Introductory case: Assume that we are given an integer $k\geq 1$, a real number $a$, and a polynomial $P\in\mathbb R[X]$ which satisfies $$P(a)=a,\quad P^{(i)}(a)=0 \text{ for every } 1\leq i<k.$$ The goal is to find another polynomial $Q\in\mathbb R[X]$ which satisfies the following:
- A stronger property than the one satisfied by $P$, namely $$Q(a)=a,\quad Q^{(i)}(a)=0 \text{ for every } 1\leq i<\ell,$$ where $\ell$ is some integer greater than $k$.
- For every $t\in\mathbb R$, the value of $Q(t)$ should be easily computable* given the value of $P(t)$.
This is for instance achievable by taking $Q:=(P-a)^2+a$ and $\ell:=2k$.
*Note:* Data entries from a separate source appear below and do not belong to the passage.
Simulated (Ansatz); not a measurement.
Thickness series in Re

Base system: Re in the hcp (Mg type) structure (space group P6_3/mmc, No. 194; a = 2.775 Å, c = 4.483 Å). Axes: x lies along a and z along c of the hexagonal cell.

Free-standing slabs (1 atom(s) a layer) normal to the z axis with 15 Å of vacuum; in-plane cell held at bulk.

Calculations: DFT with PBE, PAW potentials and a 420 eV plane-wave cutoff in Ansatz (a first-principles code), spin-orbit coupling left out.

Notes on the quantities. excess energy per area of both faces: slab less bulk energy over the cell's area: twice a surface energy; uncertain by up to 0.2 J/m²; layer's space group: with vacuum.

Question: Does this generalise to two values $a$ and $b$, for instance? More precisely, assume we are given an integer $k\geq 1$, two real numbers $a\neq b$, and a polynomial $P\in\mathbb R[X]$ which satisfies $$P(a)=a,\quad P(b)=b,\quad P^{(i)}(a)=0 \text{ for every } 1\leq i<k,\quad P^{(i)}(b)=0 \text{ for every } 1\leq i<k$$ The goal is to find another polynomial $Q\in\mathbb R[X]$ which satisfies the following:
- A stronger property than the one satisfied by $P$, namely $$Q(a)=a,\quad Q(b)=b,\quad Q^{(i)}(a)=0 \text{ for every } 1\leq i<\ell,\quad Q^{(i)}(b)=0 \text{ for every } 1\leq i<\ell,$$ where $\ell$ is some integer greater than $k$.
- For every $t\in\mathbb R$, the value of $Q(t)$ should be easily computable* given the value of $P(t)$.
It would then be natural to see if this also works for three values, or more generally, for $n$ values. But I believe that if we are able to understand the case with two values, we might be able to generalise.
*Easily computable means trying to minimise the number of required multiplications.